Review

“And Then the Rodeo Burned Down”, King’s Head Theatre

Tom Bolton in north London
23 January 2023

 

Chloe Rice and Natasha Roland are New York-based performers, a two-person company who have made their way to Islington via a short but fêted run at the 2022 Edinburgh Fringe which won them a coveted Fringe First Award. Their unclassifiable show And Then the Rodeo Burned Down now has a well-deserved long booking at the King’s Head Theatre. They bring a strong sense of Edinburgh summer excitement to dark January London, with a boundary-dissolving show that combines physical theatre, writing, and music to enchant and confound the audience.

 

Natasha Roland and Chloe Rice. 

 

The tiny King’s Head stage is configured in the round with a lone star painted on the floor, the entirety of the set. Rice and Roland, in cowboy gear, are apparently part of a rodeo show, where Rice works as the Rodeo Comedian. Roland is her shadow, then the lead cowboy, then a horse. The rodeo is “the best place in the world” Rice keeps telling us, but the cowboy is an arrogant prick, the horse is trying to escape rodeo animal abuse, and she is put firmly in her place. Rice says she does not need a shadow, but Roland follows her around anyway, matching her gestures while taking a persistent interest in whether cowboys are allowed to kiss one another.

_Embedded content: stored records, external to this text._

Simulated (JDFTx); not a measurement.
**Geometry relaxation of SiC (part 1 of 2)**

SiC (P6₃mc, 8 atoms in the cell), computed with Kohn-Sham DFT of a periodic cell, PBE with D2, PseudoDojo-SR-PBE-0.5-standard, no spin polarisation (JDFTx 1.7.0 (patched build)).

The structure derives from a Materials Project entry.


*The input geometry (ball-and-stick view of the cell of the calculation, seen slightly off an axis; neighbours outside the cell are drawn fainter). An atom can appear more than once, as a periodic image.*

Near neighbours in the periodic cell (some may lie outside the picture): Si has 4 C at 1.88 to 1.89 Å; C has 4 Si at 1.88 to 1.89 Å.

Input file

The scenario is weird, like an acid-fuelled American nightmare with all the right pieces, but in the wrong order. A lighter keeps appearing, the lighting is blood red, and the music is all about fire. Then the lights go out. The performers step out of their roles, and admit they have not thought the plot through and are short of the funds they need to finish. The construct collapses and we are left with the reality of fringe performers, struggling to make ends meet, personally, creatively, and financially.

 

Chloe Rice (foreground) and Natasha Roland. 

 

Rice and Roland are fine physical performers and, while the first half of the show leaves the audience hanging to some extent, their interaction is a joy to watch. They twirl, tumble, and twist in perfect synchronicity, moving as one. Roland dogs Rice, matching her actions with eerie prescience and great charm. Then, as the cowboy, she turns on the masculine arrogance which crackles through her cigarette, this being something that embodies her rodeo status. Their skits have the feel of Laurel and Hardy silent comedy routines set loose in a Western dreamscape.

The show is punctuated with songs: Johnny Cash, Miley Cyrus, and Dolly Parton, whose ‘9 to 5’ bookends the evening. This is the key to some of what is going on. The rodeo is a microcosm of the unequal dynamics of the workplace, and the fringe stage in particular, where gender roles dictate what people can be, and how much power they are allowed.

Gender is at the heart of the show, which features two queer female performers playing a series of men in stereotypical male roles, before unravelling their roles. With pretence finally stripped away Roland and Rice eventually play themselves, and their personal dynamic is real and delightful. As a stage couple, their interaction is the show’s greatest strength and the way they physically respond to one another is a pleasure to watch. As themselves, they can build something that does not need permission from anyone. As Dolly puts it, “You’re just a step on the boss-man’s ladder / but you got dreams he’ll never take away.” Roland and Rice never work out how to end the show, or whether the rodeo burned down at all, but they know where they put the lighter.